The National Galleries of Scotland

National Gallery Painting

Painting hanging in The National Gallery


One of the most influential Scottish painters, Robert Scott Lauder was a visionary whose style and artistic presence dominated late 19th century artistic circles. After training in Scotland and later working in London, Lauder spent five years in Italy and returned to London in 1838, where he would paint pictures based on the works of Sir Walter Scott. In 1852, Lauder returned to Edinburgh where he became the Director of the Trustees’ Academy and taught such acclaimed artists as Sir William Quiller Orchardson, John Pettie, William McTaggart, Robert Herdman, George Paul Chalmers, and Peter Graham.

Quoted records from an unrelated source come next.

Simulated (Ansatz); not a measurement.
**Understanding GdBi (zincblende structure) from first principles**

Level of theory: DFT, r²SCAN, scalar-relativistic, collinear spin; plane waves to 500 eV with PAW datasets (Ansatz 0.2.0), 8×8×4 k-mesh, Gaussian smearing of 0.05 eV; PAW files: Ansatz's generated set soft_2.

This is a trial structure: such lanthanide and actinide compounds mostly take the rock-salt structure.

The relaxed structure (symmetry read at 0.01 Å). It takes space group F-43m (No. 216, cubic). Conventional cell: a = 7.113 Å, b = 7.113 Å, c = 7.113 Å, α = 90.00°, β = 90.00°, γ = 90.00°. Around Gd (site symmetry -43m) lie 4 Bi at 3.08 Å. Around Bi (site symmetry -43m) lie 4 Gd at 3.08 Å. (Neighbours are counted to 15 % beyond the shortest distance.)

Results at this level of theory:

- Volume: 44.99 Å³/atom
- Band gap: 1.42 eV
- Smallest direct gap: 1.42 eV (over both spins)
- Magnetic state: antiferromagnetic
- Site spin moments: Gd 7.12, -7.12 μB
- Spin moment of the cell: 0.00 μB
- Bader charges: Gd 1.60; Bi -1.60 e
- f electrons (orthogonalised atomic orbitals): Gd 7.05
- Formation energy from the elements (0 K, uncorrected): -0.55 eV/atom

Christ Teacheth Humility (1847) is largely considered one of Lauder’s most important works and is of monumental size. It suggests influence by Sir David Wilkie’s Knox Dispensing the Sacrament at Calder House, and some awareness of Rembrandt’s etching The Hundred Guilder Print. It was presented to the National Gallery in 1897 by the Royal Association for the Promotion of Fine Arts (RAPFAS).

In 2018, American Friends of British Art approved a grant in excess of $5,000 toward the cleaning and restoration of Lauder’s painting, Christ Teacheth Humility.